One day, back in the late 1980s, when I was a newspaper editor, I got a phone call from a New Rochelle woman who told me about Lou Gehrig, the Yankee slugger who had lived in New Rochelle during the bulk of his great career.
Gehrig liked hanging out at the boatyard and before spring training would help move the heavy Hudson Park swim floats into place. Naturally shy yet far more accessible than today’s multimillionaire players, he made friends with the city workers — one of whom was this woman’s husband.
The woman said Gehrig gave her husband one of his Yankee uniforms as a gift. She had no particular love for baseball, but even after her husband died, she dutifully kept Gehrig’s shirt and pants tucked away in mothballs. Finally, she decided to clean out her closet, and among the things she tossed was Gehrig’s uniform.
I didn’t have the heart to tell her what a mistake that was, though I think she sensed it. Two years ago, a game-used jersey — no pants, just the jersey! — from Gehrig’s last great season, 1937, sold at auction for $2.58 million.
That’s crazy money.
But forget all that. Jon and Ali Credendino have none of the stuff prized by memorabilia collectors. What they do have can’t be valued in cold cash so much as measured in pride, patience, and honest hard work, which happen to be some of the finer qualities imbued in Gehrig himself. Looking at it that way, the Credendinos may possess the finest piece of Lou Gehrig memorabilia of all: his New Rochelle house at 9 Meadow Lane.
Gehrig bought the Colonial-style house for his German immigrant parents in 1927, when he was an established star, batting cleanup behind Babe Ruth in the legendary Yankees’ Murderers’ Row. Built on a prim, slightly elevated corner lot in 1895, the house was a Christmas gift to Gehrig’s mother. Showing it to her was “the proudest day of my life,” Gehrig said.
He lived there with his mother and father for several years, until he got married and moved to an apartment at 5 Circuit Road, a short distance away.
Inexplicably, Gehrig’s parents lost the house to foreclosure in 1937. The house changed owners a few times and was rented out. It eventually fell into disrepair, and by 2017 was in pretty rough condition — a domicile fit for freeloading squirrels.
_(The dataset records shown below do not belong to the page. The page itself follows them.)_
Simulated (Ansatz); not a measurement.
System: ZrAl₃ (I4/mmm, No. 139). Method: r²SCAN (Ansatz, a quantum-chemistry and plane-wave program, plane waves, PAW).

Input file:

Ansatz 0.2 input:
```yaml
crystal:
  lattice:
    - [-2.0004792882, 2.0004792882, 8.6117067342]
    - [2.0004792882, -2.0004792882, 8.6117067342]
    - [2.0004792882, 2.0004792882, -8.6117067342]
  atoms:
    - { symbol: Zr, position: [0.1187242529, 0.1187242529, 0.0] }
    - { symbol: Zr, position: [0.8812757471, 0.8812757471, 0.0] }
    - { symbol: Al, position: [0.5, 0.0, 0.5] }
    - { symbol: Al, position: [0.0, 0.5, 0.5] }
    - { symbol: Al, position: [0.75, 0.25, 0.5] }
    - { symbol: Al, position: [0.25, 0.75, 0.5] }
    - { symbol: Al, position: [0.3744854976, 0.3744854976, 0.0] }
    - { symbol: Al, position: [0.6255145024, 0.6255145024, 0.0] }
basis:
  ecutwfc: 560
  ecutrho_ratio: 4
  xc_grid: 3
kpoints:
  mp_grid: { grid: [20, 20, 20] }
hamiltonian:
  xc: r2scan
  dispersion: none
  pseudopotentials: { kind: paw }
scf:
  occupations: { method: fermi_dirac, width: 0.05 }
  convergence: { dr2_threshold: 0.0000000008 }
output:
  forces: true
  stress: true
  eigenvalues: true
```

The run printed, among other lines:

Here’s where the Credendinos, who have four young children, enter the picture. Jon is a skilled contractor, and they were in the market for a fixer-upper.
Plus, they were Yankee fans.
Jon’s mother, Anne Richards, jumped when she learned that the Gehrig house, in all its ruined glory, was for sale. Bingo. Perfect.
“Gehrig bought the Colonial-style house for his German immigrant parents in 1927, when he was an established star, batting cleanup behind Babe Ruth.”
“This is the house for you!” she said. “It’s got the history. You gotta move on it. You gotta make it happen.”
Ali looked at the house and was initially unimpressed. Nevertheless, they put in a bid but lost out in a short sale.
Jon picks up the story: “My wife and I decided to rent. Then, in early 2019, we were looking to buy again, and my mother came out of nowhere and said, ‘Hey, the Lou Gehrig house is back on the market. Go for it.’”
This time they got it, paying $582,000. They closed on June 1, 2019, and started renovating the next day, which coincidentally was also the date Gehrig played his first game in 1925 and the date he died in 1941 from amyotrophic lateral sclerosis at the age of 37.
It would take a small book to recount all the work the Credendinos have put into the house over the past two years. Of immediate importance was replacing the main sewer line to the house, which had been perforated in 16 places by the roots of 70-foot trees that were probably there when the Gehrigs moved in.
They expanded and renovated the kitchen. Stained-glass windows were restored. The driveway was repaired and widened. There was trim work and wood restoration. A second floor was added to the garage. They evicted the squirrels.
In the basement, they found an antique clawfoot tub, which they think Gehrig (or his doting mother) may have used to handwash his uniforms. Other than that, they have not uncovered any gloves or bats. What they do feel is Gehrig’s warm spirit.
When he officially retired from baseball, Gehrig, the man they called the Iron Horse, was wasting away from ALS — and yet he said, “Today, I consider myself the luckiest man on the face of the earth.”
Those words have echoed through the ages.
“There’s really good energy here,” Ali Credendino said. “We’re extremely lucky.”